It was the most unexpected way for a conversation to start, but then again, conversations seek you out in Ireland.
“Let them be impatient if that’s the lesson they’ve got to learn to learn today!”, said the man with the twinkling eyes.
Cars awkwardly navigated past us.
Why, one might ask, has he dismounted from his bike and decided to hold court with us on this snaking mounting pass?
Yet in the next few minutes, this extraordinary man, clad in bright blue neoprene and set against the mournful Irish horizon, would disseminate several life lessons.
Today, I want to share the gospel of Damien with you.
“Everyone has a message. But the thing is that you don’t know who it’s for. That’s why you have to get out into the world and talk to as many people as possible. So you can find out who it’s for.”

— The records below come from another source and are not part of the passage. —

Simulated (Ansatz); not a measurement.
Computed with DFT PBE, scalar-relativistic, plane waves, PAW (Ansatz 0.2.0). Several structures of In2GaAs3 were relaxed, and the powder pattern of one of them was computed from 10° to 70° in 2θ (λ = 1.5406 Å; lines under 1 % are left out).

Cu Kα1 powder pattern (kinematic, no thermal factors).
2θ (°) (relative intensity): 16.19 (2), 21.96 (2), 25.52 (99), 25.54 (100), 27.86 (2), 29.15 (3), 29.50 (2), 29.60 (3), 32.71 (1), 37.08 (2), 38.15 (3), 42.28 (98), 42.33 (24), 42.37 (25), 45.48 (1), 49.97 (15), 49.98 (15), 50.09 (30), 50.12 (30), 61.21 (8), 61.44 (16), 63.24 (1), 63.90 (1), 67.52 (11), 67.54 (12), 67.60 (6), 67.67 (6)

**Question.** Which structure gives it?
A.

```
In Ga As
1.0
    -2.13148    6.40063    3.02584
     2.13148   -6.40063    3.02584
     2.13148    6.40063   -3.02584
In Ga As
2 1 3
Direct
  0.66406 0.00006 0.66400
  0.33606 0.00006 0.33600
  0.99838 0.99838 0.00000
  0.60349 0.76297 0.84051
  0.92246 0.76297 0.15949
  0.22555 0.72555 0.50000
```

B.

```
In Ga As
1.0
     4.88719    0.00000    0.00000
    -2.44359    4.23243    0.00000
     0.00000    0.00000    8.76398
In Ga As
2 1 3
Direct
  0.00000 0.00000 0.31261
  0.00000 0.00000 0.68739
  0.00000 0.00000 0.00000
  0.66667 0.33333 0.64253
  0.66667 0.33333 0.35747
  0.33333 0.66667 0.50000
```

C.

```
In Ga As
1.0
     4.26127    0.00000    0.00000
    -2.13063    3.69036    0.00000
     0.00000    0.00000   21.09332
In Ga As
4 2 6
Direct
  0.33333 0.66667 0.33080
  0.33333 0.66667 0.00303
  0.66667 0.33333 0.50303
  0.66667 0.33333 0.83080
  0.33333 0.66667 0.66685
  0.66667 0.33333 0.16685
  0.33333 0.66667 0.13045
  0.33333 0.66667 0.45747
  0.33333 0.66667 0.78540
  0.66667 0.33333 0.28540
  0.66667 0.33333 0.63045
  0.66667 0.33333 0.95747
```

Sometimes, it’s not just what someone says but how they say it that leaves a mark.
This mysterious Damien seemed immune to the rain beating down.
In fact, it didn’t matter what was going on outside, because he was propelled by a force of living energy.
Some people walk before themselves. Or rather, cast such a spell that you don’t see their flesh at all - only a vibrant, living essence.
What struck me about this “message” is that you don’t arrive at it by thinking; it’s revealed when you have the courage to live it.
It’s okay if you don’t know what it is yet.
Maybe you are not meant to!
You figure it out along the way.
And more so, you must do - because if finding out and giving this message is life’s purpose - then your life is not entirely your own anyway.
It can only be realised through both its discovery and its giving.
The rain beat down and Damien, head peering in through the window now, continued.
“Well the thing about life is, you’ve got till you’re 80 to work it out. Till you’re 80. You don’t need to have it all figured out yet. You’re doing just fine - as long as you keep looking.”
This matters.
And I hope that whoever might need to hear it hears it.
You have until you’re 80 to work it out.
This is hard to share, but I lost a friend to suicide this year.
A brilliant, brilliant man who was so loved and yet whose demons overcame him.
Too many of us are assailed by silent, treacherous voices. And too often, these voices are given no outlet.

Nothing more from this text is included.